In linear programming, the objective function is a crucial element that acts as the foundation for what you are trying to achieve. In this exercise, our man wants to maximize his profit from selling bags of peanuts and candy.
The objective function is a mathematical representation of this goal.
It tells us how the profit depends on the number of bags of peanuts, represented as \( x \), and candy, represented as \( y \). For the peanuts, the profit is \(3x - 2x = x\), while for the candy, it is \(5.5y - 4y = 1.5y\). Collectively, the equation we need to maximize is given by:

• \( P = x + 1.5y \)

The objective function guides all subsequent calculations to find the optimal numbers of each type of bag to be sold for maximum profit.

Constraints are the limitations or restrictions imposed on the decision variables, \(x\) and \(y\), in linear programming. Here, you must consider financial, physical, and logical limits the man faces at his stand.
Constraints can be likened to rules that must be respected while trying to achieve the objective function.
In our problem, we have the following constraints:

• Budget Limit: \( 2x + 4y \leq 2000 \)
• Peanut Storage Constraint: \( x \leq 500 \)
• Candy Storage Constraint: \( y \leq 400 \)
• Total Sales Constraint: \( x + y \leq 700 \)

These rules ensure that you do not overspend, overextend storage, or exceed the maximum sales based on past experiences. Remember, \( x, y \geq 0 \) due to non-negativity constraints, ensuring no negative number of bags.

The feasible region is a critical concept in linear programming. It represents all possible combinations of the variables \(x\) and \(y\) that satisfy the constraints. Visualizing the feasible region often involves plotting it on a graph based on the constraints.
By graphing the constraints, you create a map that shows you what combinations of peanuts and candy can be sold simultaneously.
The feasible region is the intersection area on the graph where all these constraints overlap and the solutions remain valid.Within this region, the boundaries are shaped by:

• \( 2x + 4y = 2000 \)
• \( x = 500 \)
• \( y = 400 \)
• \( x + y = 700 \)

It's within this area that we find what mix of \(x\) and \(y\) offers the maximum profit, making the feasible region a target for finding the optimal solution.
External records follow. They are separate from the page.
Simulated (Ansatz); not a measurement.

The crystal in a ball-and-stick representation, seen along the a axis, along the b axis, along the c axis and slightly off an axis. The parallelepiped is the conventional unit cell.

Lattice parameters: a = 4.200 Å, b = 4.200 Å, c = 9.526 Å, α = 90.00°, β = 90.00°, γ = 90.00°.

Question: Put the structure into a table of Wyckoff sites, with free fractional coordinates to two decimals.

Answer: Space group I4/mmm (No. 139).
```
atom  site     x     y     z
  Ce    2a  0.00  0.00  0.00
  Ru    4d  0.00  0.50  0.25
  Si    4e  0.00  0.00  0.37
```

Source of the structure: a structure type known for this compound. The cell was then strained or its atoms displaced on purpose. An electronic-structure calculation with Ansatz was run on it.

Profit maximization is the ultimate goal in this exercise, aimed at determining the best number of bags of peanuts \(x\) and candy \(y\) to sell. Once the feasible region is identified, the next step is evaluating the objective function at several critical points, called vertices, within this region.
These vertices represent potential solutions that might optimize profit.
At each vertex, we calculate the expected profit by substituting the coordinates back into the objective function \( P = x + 1.5y \).For instance:

• At Point (0, 400): Profit is \(0 + 1.5 \, \times \, 400 = 600\).
• At Point (500, 0): Profit is \(500 + 1.5 \, \times \, 0 = 500\).
• At Point (300, 400): Profit is \(300 + 1.5 \, \times \, 400 = 900\).
• At Point (500, 200): Profit is \(500 + 1.5 \, \times \, 200 = 800\).

The maximum profit is precisely where it's the highest among these calculations, which is at point (300, 400) with a profit of 900. Thus, the man should prepare 300 bags of peanuts and 400 bags of candy to maximize his profit at the fair.